Part of the “uniform” of my 20s was a black, suede backpack. I was living in San Francisco, but bought it at St. Mark’s Place in New York. Its contents varied depending on where I was going, but two things were a constant– condoms and a portable toothbrush.
These two items collectively served as a reminder that I was ready for anything. And that the world was full of possibilities. A sort of slutty message of hope.
I’m not in my 20s anymore.
And yet, I’ve been carrying around a handful of condoms in my bag – tucked into a zippered case, attached on a string – ever since my ex asked me for a divorce last May.
My friend Mary Kate noticed them last week when I was leaving her house, as I was pulling my keys out of the zippered case. I saw her glance. Not in a nosy way… just following my hands.
I told her about the black backpack. San Francisco. The condoms and the toothbrush. How I felt like anything was possible.
I also told her I felt like a 14-year-old boy who carries around a condom for so long that his wallet is now imprinted with a circle. But that carrying them somehow reminded me that I’m ready. Like a Boy Scout. “Because you never know where you are going to meet someone…”
She laughed. She always laughs – it is one of her more charming qualities – and teasingly said, “Right. You’ll just meet some guy, bring him home and sleep with him?”
She already knew the answer. So did I.
Once upon a time, “Yes.” But not anymore.
Not because I’ve had an ideological shift. It’s not a question of morals. Never has been. Just the painful awareness – which I’ve written about at length – that I am not capable of casual. And the guidance I’ve been given to avoid the manufacture of my own misery.
I learned that with Mr. Thursday Night last spring. And with the Southern Svengali in the fall.
It’s not about the sex. (Because we didn’t have sex.) It’s not about ridiculously-devilishly-handsome good looks. (Although both of them possessed those.)
It’s the connection. The energy. The emotional intimacy. That’s the turn on…and what ultimately brings me to a physical connection. I thought it was always my body moving too fast. But really it’s my mouth. My ears. My heart.

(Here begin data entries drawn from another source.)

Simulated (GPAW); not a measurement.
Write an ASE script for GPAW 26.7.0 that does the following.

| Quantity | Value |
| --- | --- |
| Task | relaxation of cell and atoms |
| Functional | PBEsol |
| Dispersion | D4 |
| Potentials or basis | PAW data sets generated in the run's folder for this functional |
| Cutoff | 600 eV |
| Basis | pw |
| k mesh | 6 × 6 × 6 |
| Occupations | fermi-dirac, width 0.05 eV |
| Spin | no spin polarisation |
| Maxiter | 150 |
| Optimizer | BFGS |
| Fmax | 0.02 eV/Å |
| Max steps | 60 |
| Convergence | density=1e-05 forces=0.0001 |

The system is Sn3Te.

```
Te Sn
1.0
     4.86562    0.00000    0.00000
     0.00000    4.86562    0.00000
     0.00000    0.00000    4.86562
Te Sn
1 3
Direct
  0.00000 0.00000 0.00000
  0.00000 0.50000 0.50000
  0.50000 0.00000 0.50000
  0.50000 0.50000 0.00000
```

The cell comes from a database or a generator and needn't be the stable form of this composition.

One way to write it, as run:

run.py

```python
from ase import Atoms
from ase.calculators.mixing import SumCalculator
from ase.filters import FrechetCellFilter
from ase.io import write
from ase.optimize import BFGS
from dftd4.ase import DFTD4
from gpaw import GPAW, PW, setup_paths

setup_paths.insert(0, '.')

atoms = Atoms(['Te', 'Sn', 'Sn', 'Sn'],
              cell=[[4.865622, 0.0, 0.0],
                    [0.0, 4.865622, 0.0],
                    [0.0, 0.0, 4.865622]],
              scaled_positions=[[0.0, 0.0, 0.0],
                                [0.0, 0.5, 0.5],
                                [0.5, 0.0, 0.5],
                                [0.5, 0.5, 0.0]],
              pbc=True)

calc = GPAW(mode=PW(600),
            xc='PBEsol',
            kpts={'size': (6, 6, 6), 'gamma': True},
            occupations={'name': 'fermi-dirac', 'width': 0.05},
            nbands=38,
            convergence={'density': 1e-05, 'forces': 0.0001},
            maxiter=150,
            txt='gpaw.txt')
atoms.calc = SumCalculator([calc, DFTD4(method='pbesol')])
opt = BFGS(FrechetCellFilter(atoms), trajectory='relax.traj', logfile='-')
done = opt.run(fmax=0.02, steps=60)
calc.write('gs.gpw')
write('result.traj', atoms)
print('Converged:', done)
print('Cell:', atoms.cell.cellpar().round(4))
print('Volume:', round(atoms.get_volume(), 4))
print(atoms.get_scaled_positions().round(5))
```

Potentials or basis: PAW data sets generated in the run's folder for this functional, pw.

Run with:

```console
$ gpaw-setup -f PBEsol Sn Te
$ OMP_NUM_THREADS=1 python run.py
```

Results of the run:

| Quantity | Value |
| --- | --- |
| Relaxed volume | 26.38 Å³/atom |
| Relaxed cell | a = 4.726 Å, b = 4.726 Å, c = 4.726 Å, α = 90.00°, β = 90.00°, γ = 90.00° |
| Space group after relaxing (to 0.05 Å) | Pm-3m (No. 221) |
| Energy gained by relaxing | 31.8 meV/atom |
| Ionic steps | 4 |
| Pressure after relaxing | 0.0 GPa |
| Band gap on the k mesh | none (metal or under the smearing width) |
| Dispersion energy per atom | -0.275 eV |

I mentioned this conversation to a friend the next day. She asked if it had occurred to me that every time I open that zippered case – which is several times a day, as I keep my keys in there also – I remind myself of the sex I am not having. Or, more to the point, of the intimacy – both physical and emotional – that I do not have in my life right now.
It had not.
The deliberate manufacturing of my own misery.
She continued speaking but I heard little of what she said as I was stuck on this new idea. I unzipped the pouch, pulled out the sleeve of condoms, walked into my bedroom and put them in the drawer next to my bed. All the while, she kept talking.
“I just took them out of my bag,” I interrupted.
I added that should I find myself in the position where I “just have to have sex, right here, right now,” I can go to a Walgreens – most of them are open 24/7.
“Perhaps that would serve as a pause,” she replied.
It’s been a little over a week since I took the condoms out of my bag. And the world still feels full of possibilities.
Epilogue: In taking photographs for this blog, I noticed that the condoms had expired. I promptly tossed them in the trash.